I've been having a lot of fun with the "Ok Google" feature of my Android phone.
In fact, I've been adding new commands to it (I'll describe how that's done in future articles). But once I enabled "Ok Google" on my laptop, and my wife enabled it on her Android phone, and then I went out to dinner with some friends who also used the feature, it became clear that "Ok Google" would not be able to scale in real-life situations.
The problem is simple: Because everyone's device answers to "Ok Google" and because there's no voice training required, whenever anyone in range says "Ok Google," all of the electronics decide to connect to the great brain in the sky and start listening.

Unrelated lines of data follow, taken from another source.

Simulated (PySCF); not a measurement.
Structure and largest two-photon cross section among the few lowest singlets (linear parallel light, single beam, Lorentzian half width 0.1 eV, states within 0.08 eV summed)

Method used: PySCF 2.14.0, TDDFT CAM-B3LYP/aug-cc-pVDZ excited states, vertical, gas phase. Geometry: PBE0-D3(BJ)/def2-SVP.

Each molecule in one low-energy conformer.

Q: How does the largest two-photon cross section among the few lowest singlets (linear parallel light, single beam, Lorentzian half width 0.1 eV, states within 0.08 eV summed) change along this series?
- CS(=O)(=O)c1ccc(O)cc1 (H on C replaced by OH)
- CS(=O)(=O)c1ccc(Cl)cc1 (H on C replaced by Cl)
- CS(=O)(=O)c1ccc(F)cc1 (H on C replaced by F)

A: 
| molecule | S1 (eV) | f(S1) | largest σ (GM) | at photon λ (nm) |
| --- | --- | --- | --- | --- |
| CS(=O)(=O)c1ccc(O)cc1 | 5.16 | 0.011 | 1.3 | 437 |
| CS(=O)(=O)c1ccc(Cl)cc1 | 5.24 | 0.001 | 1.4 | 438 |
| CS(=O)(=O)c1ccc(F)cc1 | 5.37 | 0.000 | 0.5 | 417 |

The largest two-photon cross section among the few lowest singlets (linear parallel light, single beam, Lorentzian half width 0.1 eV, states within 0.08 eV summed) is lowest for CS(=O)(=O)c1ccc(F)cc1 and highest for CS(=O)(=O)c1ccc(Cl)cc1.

Worse, an instruction or question one person might give can be interpreted and acted upon by all the devices within listening distance.
It could be a Monty Python skit, it's so ridiculous.
But how serious is this as a problem? In part, that depends on whether or not you think voice commands will become a key aspect of how we interact with our electronic partners.
When I posed this topic to the ZDNet editorial team, my colleague Steven Vaughan-Nichols commented, "I've long wondered how well voice would scale period in a business. I always thought it would prove to be a real problem. I suspect we've finally reached a point where voice-recognition is mainstream enough that we're going to start seeing its problems."
He's right, as I'm about to prove.
I decided to go about this semi-scientifically. I started with an open ended research question: "Given the ability of devices to respond to the spoken phrase 'Ok Google,' could there actually be a potential problem in terms of cross-contamination of vocal commands?"
See? That's right. I'm a real, live scientist 'n stuff.
I set up an experiment to measure how far away from a device (in this case, my Samsung Galaxy S4) a person could be and still trigger "Ok Google." To make sure the "Ok Google" request was consistent, I recorded it into another device (my iPhone) and played it back at exactly 60 dB (decibel), which is the sound level of normal conversation.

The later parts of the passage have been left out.